When retired Jordanian Maj Gen Saleh Al Mayteh told the Emirates Centre for Strategic Studies and Research (ECSSR) late last week that the Arab world should build on the military success it has achieved in Yemen, he said he wasn’t advocating a new concept. Dr Al Mayteh argued that a joint Arab military force would bring strength to the region through cooperation in terms of strategy and the deployments of resources. Indeed, intellectuals and politicians have long discussed creating an Arab version of Nato, the 28-country alliance of countries from North America and Europe. For decades, the Arab world has been filled with both rhetoric and action when it comes to the practicality of such a force. From the late 1940s to the 1960s, Arab states joined together to fight battles from Yemen to Palestine. In the mid-1970s, there was a unified Arab fighting force trying to bring stability to Lebanon. By and large, these initiatives did not have the coherence of a Nato-like force and suffered from different military doctrines and strategies. But that doesn’t mean that the region couldn’t do with a unified Arab fighting force now.

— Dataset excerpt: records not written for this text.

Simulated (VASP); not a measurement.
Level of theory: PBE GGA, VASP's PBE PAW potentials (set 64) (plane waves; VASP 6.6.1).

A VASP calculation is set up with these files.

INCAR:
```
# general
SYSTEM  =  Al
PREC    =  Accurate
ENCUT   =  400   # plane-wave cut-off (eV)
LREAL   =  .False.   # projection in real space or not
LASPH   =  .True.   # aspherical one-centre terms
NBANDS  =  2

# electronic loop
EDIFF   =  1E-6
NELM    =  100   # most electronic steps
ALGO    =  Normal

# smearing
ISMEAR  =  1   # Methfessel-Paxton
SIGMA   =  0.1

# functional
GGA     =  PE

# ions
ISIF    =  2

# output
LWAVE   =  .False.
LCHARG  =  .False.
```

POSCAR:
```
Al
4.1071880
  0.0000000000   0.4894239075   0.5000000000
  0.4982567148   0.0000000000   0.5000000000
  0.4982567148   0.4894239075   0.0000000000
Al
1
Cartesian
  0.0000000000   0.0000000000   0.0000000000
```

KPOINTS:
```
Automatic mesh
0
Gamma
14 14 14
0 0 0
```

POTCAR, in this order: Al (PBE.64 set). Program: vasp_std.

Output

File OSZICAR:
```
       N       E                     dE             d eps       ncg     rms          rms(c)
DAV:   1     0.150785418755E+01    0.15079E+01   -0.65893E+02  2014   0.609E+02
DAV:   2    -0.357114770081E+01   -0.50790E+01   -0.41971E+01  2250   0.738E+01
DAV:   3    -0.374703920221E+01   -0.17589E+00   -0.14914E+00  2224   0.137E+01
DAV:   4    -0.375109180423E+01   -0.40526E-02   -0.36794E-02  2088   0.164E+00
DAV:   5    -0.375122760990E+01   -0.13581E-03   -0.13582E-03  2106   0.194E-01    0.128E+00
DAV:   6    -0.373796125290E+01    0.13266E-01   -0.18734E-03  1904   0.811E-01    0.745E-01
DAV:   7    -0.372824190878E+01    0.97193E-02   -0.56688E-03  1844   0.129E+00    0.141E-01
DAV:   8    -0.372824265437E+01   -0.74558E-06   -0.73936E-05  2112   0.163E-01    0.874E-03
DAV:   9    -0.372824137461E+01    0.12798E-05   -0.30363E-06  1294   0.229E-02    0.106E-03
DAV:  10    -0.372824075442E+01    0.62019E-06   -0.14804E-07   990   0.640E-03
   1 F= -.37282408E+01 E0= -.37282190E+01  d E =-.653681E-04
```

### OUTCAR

What made Dr Al Mayteh’s comments noteworthy were his calls to extend Arab partnership beyond the military realm into issues concerning energy, food and water security as well as economic partnership. The GCC’s intervention in Yemen on the side of the legitimate government, coupled with the recent Cairo Declaration between Egypt and Saudi Arabia point to a new military reality in the region. The anchor of this reality is the GCC’s security alliance, which has proven to be one of the most stable security arrangements in the modern Middle East through initiatives like the Peninsula Shield Forces. Not only would a Nato-like Arab fighting force send the right message of unity to the international community in the face of regional threats, but such a force could spur deeper economic and even geopolitical corporation. As a region, we could use assets such as the large manpower reservoirs of Yemen and Egypt along with the entrepreneurial spirit of Jordan and the UAE to raise the overall collective health of the Middle East. As a region, we would be replacing rhetoric with concrete action on multiple fronts and thus preparing ourselves for challenges that lie ahead in the realms of food and energy security.